Uppermost in my mind as I create this work are ideas about what is arguably the greatest challenge humankind has had to face in its entire history: the effect of Climate Change on a global scale in our foreseeable lifetime. I now consider this topic to be the most important subject to inform and engage my artistic practice.
Following a residency in Hobart earlier this year at the invitation of Lynchpin (a private scholarship program based at the Institute of Marine and Antarctic Studies) my practise has been reinforced by an understanding of the Southern Ocean as the single most influential ocean in relation to our global climate. This puts Australia right at the forefront of discussion.

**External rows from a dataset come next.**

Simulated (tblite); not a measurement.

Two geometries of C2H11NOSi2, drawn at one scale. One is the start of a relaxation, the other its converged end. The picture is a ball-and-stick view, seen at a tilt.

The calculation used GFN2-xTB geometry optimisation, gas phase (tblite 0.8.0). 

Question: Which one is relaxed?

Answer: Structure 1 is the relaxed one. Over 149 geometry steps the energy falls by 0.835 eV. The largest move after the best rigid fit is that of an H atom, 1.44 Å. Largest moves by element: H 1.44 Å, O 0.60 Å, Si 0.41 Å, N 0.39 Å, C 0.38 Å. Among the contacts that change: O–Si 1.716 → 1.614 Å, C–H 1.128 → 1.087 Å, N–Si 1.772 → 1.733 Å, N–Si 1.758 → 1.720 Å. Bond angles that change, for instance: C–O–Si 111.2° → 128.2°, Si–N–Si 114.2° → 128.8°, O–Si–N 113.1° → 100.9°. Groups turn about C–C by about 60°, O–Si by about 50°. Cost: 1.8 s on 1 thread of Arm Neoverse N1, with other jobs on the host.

The work I am proposing is a video installation that combines footage from the Antarctic with footage I have taken that responds to what I see as the growing emotional burden the evidence around climate change is having on the scientific community and on the community at large.
My intention is to create a place where people can experience this burden in a metaphorical and visceral way free of rhetoric and politics, a place simply to acknowledge the emotions that arise without feeling the need to push them away in response to the the overwhelming helplessness of the situation.
I will be using projected video footage to create a space of immersion, placing my audience between two large satellite dishes placed opposite each other in a darkened room.
I will also be creating audio that will incorporate sound and spoken word. Poetry will be used to give voice to the amorphous, slowed down and continuous imagery: the relentless passage of ice floes on one side and the slow appearance and disappearance of the head and shoulders of a woman on the other.